I hope you have been enjoying this summer. Well, here it is summer. It’s been very hot and humid this year in southern New Hampshire, but life is good. Since we only really have three or four months of warm weather, I’ll take it!
As always, I have been on the hunt for new things to add to the Vintage Eve’s shop this summer. I’ve come across some nice pieces, too! I am definitely drawn to fine china. It’s part of my obsession with vintage kitchen stuff (as if you couldn’t tell from reading this blog), but that’s why I have the shop — to support my habit, which in turn allows me to buy more. It’s a circle.
I happen to have a few pieces by Noritake and I was wondering the other day how long they have been in business. So, here we go.
Noritake started as a trading company in 1876. According to Noritakechina.com it was the baby of the Morimura brothers. Ichizaemon Morimura decided to open an export business, mainly to keep money flowing into his country, and he sent his brother, Toyo, to New York to open Morimura Brothers, an import business. Very smart really. Morimura Brothers imported china and other items for sale in the U.S., exported by the other brother, Ichizaemon (Noritake.co.jp).

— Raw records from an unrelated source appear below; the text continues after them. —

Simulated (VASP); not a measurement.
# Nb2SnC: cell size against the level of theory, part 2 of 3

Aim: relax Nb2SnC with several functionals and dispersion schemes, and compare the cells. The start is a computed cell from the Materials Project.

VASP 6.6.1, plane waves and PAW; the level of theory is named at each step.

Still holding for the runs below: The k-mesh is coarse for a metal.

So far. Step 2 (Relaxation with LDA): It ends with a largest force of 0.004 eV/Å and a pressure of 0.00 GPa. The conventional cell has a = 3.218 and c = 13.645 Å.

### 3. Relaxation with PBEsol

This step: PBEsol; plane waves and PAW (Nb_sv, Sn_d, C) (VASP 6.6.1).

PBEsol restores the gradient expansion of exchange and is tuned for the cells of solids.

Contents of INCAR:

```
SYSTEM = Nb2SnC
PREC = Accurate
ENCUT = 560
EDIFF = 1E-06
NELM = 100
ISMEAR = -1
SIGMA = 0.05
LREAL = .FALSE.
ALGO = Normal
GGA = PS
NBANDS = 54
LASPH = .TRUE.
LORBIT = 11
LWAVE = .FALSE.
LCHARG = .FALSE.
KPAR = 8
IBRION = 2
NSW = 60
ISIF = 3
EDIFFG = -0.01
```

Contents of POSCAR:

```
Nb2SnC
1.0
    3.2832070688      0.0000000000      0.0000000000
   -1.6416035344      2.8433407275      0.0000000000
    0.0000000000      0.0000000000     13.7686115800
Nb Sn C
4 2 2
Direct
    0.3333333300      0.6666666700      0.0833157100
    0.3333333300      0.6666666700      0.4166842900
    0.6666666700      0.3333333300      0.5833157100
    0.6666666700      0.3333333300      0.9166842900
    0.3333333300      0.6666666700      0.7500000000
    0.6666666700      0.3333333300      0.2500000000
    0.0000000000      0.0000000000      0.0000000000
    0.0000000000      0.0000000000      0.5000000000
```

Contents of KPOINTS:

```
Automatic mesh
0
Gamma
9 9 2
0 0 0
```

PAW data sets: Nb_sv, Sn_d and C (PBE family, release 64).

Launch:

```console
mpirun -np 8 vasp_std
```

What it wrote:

In Noritake, a small suburb of Nagoya, Japan, a factory was created in 1904, particularly to create fine porcelain dinnerware to export to the United States. It didn’t happen until 1914, though, that they were able to accomplish this feat. There was a lot of trial and error to get a dinnerware line that could be exported.
Most of their designs were hand-painted in the beginning with a liberal addition of gold embellishment. As they grew, they perfected their manufacturing techniques and Noritake took off. Noritake china is now sold world-wide. Originally, the brand was called “Nippon Toki Gomei Kaisha,” which eventually became Noritake Company, Limited.
Their backstamps, or porcelain marks, vary greatly. The earliest one is a circle with a “Maruki Mark,” dating to 1902. There is also a “Royal Sometuke NIPPON” mark that dates to 1906. One registered mark in 1908 is an “RC” underlined over a fulcrum with “Noritake” underneath. There is an extensive list of marks with pictures at http://www.noritakecollectorsguild.info/bstamps/. Check them out.
It was very interesting that two brothers started this company, and that it is still in business. The company managed to diversify into many different fields, which served them well. Along with fine china, the company currently creates grinding wheels for various industries, their printing and color mixing techniques are used in technology, including automobiles, and their engineering techniques are used in yet other areas of industry. They survived during the Occupation years after WWII, and continued to create and diversify into present day.
I hope you enjoyed learning about this company with its rich history. Japan itself is a beautiful country. My daughter recently returned from a school trip there, and her pictures are amazing.
I hope that you enjoy the rest of your summer (if it’s summer where you are!). I will enjoy the roughly 60 days before it turns colder here, although, I’m more a fan of Autumn in New Hampshire, anyway. If you’ve never experienced a Fall in New Hampshire, with the burst of oranges, golds, and reds, it’s amazing, and only lasts a month, maybe a month and a half if you’re lucky. I’m hoping for a long Autumn before the snow flies. Have a great week!